His castle, called Llys Bradwen, was situated below Dolgelley, between Cader Idris and the estuary. Not a stone of it remains at present, although the foundations can be traced.

From ‘Annals and Antiquities of the Counties and County Families of Wales’ by Thomas Nicholas (1872).

It’s rather nice that the RCAHMW record says “It is possible that this is an enclosed settlement such as are characteristic of the later Prehistoric, Roman and early medieval periods, albeit one of an unusual form. However it is not possible to advance any interpretation with any degree of certainty. It may be that this is the actual court of a legendary chieftain.”

March 2, 2012

Folklore

Old Stone (Pant-y-Caregl)
Standing Stone / Menhir

This is probably the source of TSC’s story, as part of a report about ‘Erratic Boulder Stones at Clun’, in ‘The Antiquary’ for March 1884. I don’t know if Coflein have changed their mind, but now they call it a Standing Stone (question mark).

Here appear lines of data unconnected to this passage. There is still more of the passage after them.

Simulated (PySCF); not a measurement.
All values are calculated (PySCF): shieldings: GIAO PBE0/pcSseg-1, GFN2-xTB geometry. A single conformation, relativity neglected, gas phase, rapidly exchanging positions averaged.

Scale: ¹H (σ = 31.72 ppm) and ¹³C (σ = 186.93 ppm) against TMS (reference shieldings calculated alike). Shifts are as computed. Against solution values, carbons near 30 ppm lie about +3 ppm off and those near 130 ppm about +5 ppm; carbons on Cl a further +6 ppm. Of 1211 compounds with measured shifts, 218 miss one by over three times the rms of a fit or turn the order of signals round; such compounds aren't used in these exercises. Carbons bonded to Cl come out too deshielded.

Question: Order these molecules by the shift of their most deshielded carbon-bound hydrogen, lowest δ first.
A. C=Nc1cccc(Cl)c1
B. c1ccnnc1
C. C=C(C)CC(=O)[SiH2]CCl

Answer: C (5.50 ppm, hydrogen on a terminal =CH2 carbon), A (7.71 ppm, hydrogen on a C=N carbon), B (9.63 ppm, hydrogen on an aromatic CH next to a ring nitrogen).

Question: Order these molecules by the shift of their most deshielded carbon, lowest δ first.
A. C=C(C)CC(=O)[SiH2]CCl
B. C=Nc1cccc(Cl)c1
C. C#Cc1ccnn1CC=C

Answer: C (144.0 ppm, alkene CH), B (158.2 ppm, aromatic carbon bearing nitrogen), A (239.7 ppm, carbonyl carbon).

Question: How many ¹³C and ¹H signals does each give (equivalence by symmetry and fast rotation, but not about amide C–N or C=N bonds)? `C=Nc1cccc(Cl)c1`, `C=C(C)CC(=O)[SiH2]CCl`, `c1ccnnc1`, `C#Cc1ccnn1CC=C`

The Beguildy Stone; height above ground, 3ft 6in.; breadth, 4ft. 3in.; thickness – very irregular – from 12in. to 24in., thoroughly rounded at every angle. Many unsuccessful attempts have been made to remove this stone, for standing in the midst of a field, it is an obstruction to agricultural operations. At a depth of 4ft. it is said to spread out to a much greater thickness.

Its parent rock is also in the Rhayader district, though it is commonly believed to have travelled from a different direction; for the popular legend says the devil threw it from the Graig Don rocks, near Knighton, at Beguildy Church; and as a proof the marks of his hand are still pointed out upon it. One of these marks is a bowl-like depression on its upper surface 12in. diameter and 5in. deep.

Craig y Don is a steep hill above the River Teme at SO261737 (the stone is right near the river too).

Folklore

Hembury Castle
Hillfort

Certain spots on Dartmoor are more commonly haunted by the Wish Hounds more than others: and on its borders there are many long narrow lanes, closely overgrown with thorn and hazel, through which they pass in long procession on particular nights, – of which St. John’s Eve is always one.

A person who was passing at night over the moors above Withecombe, heard them sweep through the valley below him with a great cry and shouting; and when he reached the highest point of the hill, he saw them pass by, with the “Master” behind, – a dark gigantic figure, carrying a long hunting pole at his back, and with a horn slung round his neck. When they reached the ancient earthwork of Hembury Fort, – which rises on a high wooded hill above the Dart, – the Master blew a great blast upon his horn, and the whole company sank into the earth.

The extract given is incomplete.